Robert Englund, A Nightmare on Elm Street‘s Freddy Kreuger, costars as one of the tenants. Saturday Night Live  alum Tim Kazurinsky also appears as a homeless man the brothers recruit as part of their quest to conquer the Mole Man. Justin DiGiacomo, a Southern Illinois University classmate of LaFlamboy and Bradecich, plays the titular monster, his head encased in latex for 12-14 hours at a time during a sweltering July summer and fitted with white contact lenses that made him blind.

“He was literally a mole man,” says Bradecich, who adds that DiGiacomo got so far into the character that he developed a back story that explained how the Mole Man came to live underground and how the Mole People’s distinctive look evolved.

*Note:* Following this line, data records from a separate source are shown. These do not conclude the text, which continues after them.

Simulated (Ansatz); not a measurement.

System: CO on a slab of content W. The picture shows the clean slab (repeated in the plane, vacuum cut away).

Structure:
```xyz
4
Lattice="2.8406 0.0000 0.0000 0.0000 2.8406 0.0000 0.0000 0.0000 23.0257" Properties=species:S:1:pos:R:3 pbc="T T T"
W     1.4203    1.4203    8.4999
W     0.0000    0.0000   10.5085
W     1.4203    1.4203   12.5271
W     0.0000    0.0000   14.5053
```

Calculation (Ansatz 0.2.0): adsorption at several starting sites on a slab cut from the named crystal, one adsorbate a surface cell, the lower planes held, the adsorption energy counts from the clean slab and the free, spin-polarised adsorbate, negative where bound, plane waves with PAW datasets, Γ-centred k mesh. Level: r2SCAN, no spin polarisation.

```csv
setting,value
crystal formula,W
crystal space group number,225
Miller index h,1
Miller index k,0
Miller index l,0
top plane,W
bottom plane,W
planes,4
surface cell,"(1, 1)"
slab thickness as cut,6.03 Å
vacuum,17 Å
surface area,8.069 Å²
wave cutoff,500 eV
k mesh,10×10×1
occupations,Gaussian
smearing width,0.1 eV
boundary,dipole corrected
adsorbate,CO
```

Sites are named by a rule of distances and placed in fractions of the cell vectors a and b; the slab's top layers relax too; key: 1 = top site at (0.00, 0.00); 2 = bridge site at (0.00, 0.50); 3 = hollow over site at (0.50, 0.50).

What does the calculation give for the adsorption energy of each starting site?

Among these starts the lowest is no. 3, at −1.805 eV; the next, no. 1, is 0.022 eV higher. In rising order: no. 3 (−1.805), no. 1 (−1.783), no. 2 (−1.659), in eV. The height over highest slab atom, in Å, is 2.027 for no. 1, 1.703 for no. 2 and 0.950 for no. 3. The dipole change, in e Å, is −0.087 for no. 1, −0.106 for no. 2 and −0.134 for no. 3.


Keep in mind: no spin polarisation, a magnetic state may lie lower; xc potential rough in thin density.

Next up for Bradecich and LaFlamboy is Haunted House: The Movie, a story based on LaFlamboy’s work as designer, director, producer, actor, and co-owner of Statesville Haunted Prison and City of The Dead, a Chicago haunted house. (“He’s the haunted house mogul of the Midwest,” says his partner.) For now, though, they are busy traveling with The Mole Man of Belmont Avenue on the festival circuit. Upcoming appearances includes stops at the Atlanta Horror Film Festival and the Chicago Horror Film Festival.

Exuberant and funny, Mole Man demonstrates the pair’s talents as actors, writers, and directors, but it is also represents the next evolution in their partnership. Friends since college where Bradecich was an English major who acted and LaFlamboy majored in theater, the two began making shorts together in 2005 with one thought in mind.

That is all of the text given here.